Anonymous Monk has asked for the wisdom of the Perl Monks concerning the following question:

Hi Monks

Could I seek some help on the following code please?

I'm trying to Stat the pattern matched directory but am coming up with zero. Any help would be appreciated.

find(\&all, @allpaths); #Open a file called Paths.bak open (LIST, ">$tempfilepath/Paths.bak") or die "$! error trying to + overwrite"; #Foreach line (path found) $p in the array @allpathlisting foreach my $p (@allpathlisting) { print LIST "$p\n"; foreach my $s (@sfiles) { print LIST " $s\n"; } } close LIST; copy $tempallpathsoldfile, $tempallpathsnewfile or die "$! error t +rying to copyfile"; #Sub routine for File::Find. on all locations sub all { #Unless directory skip. return unless -d; # Don't recurse past folders matching the pattern. $File::Find::prune = 1 if /[IPDLMY]\d{8}$/; #Replace / with \ (my $fn = $File::Find::name) =~ tr#/#\\#; #Replace gpfs_data with nas\rdds $fn =~ s/gpfs_data/nas\\rdds/; #Push into the @allpathlisting array any paths matching the patter +n. push @allpathlisting, $fn if /[IPDLMY]\d{8}$/; # How big is it? my $fsize = (stat($fn))[7]; push @sfiles,$fsize; print "$fsize\n"; #print results to the screen, comment this out in production. print "$fn\n" if /[IPDLMY]\d{8}$/; }

Replies are listed 'Best First'.
Re: File::Find stat question
by roboticus (Chancellor) on Nov 24, 2014 at 00:48 UTC

    Try doing the stat *before* you edit the path name into something that *nix doesn't understand....

    (Alternatively, do the stat on $File::find::name instead of $fn.)

    ...roboticus

    When your only tool is a hammer, all problems look like your thumb.
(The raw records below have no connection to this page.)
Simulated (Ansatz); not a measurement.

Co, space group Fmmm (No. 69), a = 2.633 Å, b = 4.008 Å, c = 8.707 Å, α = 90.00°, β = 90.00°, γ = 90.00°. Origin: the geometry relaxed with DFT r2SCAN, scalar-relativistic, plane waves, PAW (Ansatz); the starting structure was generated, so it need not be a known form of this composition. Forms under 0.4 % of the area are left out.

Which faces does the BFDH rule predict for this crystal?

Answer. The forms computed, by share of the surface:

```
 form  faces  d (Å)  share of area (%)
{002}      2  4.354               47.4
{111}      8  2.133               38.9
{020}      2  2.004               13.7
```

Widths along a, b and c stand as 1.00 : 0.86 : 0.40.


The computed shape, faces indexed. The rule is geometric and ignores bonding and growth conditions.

      Alternatively, do the stat on $File::fin­d::name

      Actually, you want to do the stat on $_. In typical usage, File::Find has chdir'd into "sub/dir" and found "file.foo" and thus has set $_ to "file.foo" and set $File::Find::name to "sub/dir/file.foo". So doing stat on $File::Find::name will usually fail (once you've gone at least one subdirectory deep).

      - tye        

        Thanks for your advice, however it still won't work I'm getting 0 printed for

        # How big is it? my $fsize = (stat($_))[7]; push @sfiles, $fsize; print "$fsize\n";

        Also instead of a 1MB file I'm getting a 700! MB file with this bit... so something isn't right at all :-(

        foreach my $p (@allpathlisting) #Foreach line (path found) $p in the a +rray @allpathlisting { #Write each line in the array to Paths.bak print LIST "$p\n"; foreach my $s (@sfiles) { print LIST "$s\n"; } }
Re: File::Find stat question
by wjw (Priest) on Nov 24, 2014 at 04:34 UTC
    I recently was wading through something like 8k worth of digital photos, looking for duplicates and doing other little chores and found that Path::Iterator::Rule worked pretty nicely. I did not read your code carefully, but it looks like that module might work as an alternative for you. The module does have -X tests and I found it to be pretty simple to configure rules.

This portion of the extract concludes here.